Investors in precious metals may have noticed that silver tends to experience steeper price drops than gold during market retreats. This phenomenon is largely due to lower liquidity in the silver market and its dual nature as both a precious and industrial metal, according to a recent analysis by Rocks & Stocks.
The gold market is several times larger than the silver market, meaning silver has significantly less liquidity. When a market force impacts both metals, the smaller liquidity in silver leads to more pronounced volatility. For instance, on May 14, silver retreated from $88.4 to $84.5, a 6% drop, while gold lost just under 0.3% on the same day. The depth of the gold market, characterized by more capital and participants, helps absorb shocks, whereas silver's thinner market amplifies price moves.
Additionally, silver serves as both an industrial metal and a monetary metal, unlike gold, which is purely monetary. This dual role exposes silver to a 'double whammy' during certain economic events. For example, hotter inflation data that reduces the likelihood of interest rate cuts negatively impacts non-yielding precious metals. Both gold and silver suffer, but silver also faces a dimmed outlook for industrial use. Elevated interest rates are expected to slow manufacturing in sectors like solar panel production, electronics, and electric vehicles, dampening demand for silver in manufacturing and further depressing prices. Thus, one news item can hit silver twice—once for its precious metal demand and again for its industrial demand—leading to outsized price drops compared to gold.

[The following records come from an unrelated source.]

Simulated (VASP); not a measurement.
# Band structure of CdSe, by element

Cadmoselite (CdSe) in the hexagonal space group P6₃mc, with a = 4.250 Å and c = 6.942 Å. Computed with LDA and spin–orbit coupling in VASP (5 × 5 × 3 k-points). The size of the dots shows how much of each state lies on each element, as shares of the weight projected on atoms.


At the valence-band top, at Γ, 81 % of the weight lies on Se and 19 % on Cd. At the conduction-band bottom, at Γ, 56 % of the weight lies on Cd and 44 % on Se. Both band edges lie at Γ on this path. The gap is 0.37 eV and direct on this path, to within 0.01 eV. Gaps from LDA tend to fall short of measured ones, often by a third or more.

Despite these short-term swings, the long-term prospects for silver remain strong. The metal has experienced a growing supply deficit for six consecutive years, a structural force that short-term market movements do not erase. Industrial demand is rising due to AI, the energy transition, and the need to upgrade electrical grids, creating massive demand for commodities like silver and copper. Moreover, as gold prices climb due to increased central bank accumulation, concerns about national debt, and geopolitical turmoil, many investors priced out of the gold market are turning to silver. This trend suggests that silver prices are likely to continue rising over the long term, as supply has failed to catch up with surging demand.
Firms like Collective Mining Ltd. (NYSE American: CNL) (TSX: CNL) are aware of these fundamental dynamics, pressing ahead with exploration and mine development despite short-term price volatility. For investors, keeping the bigger picture in mind is crucial, as short-term price movements can cloud judgment.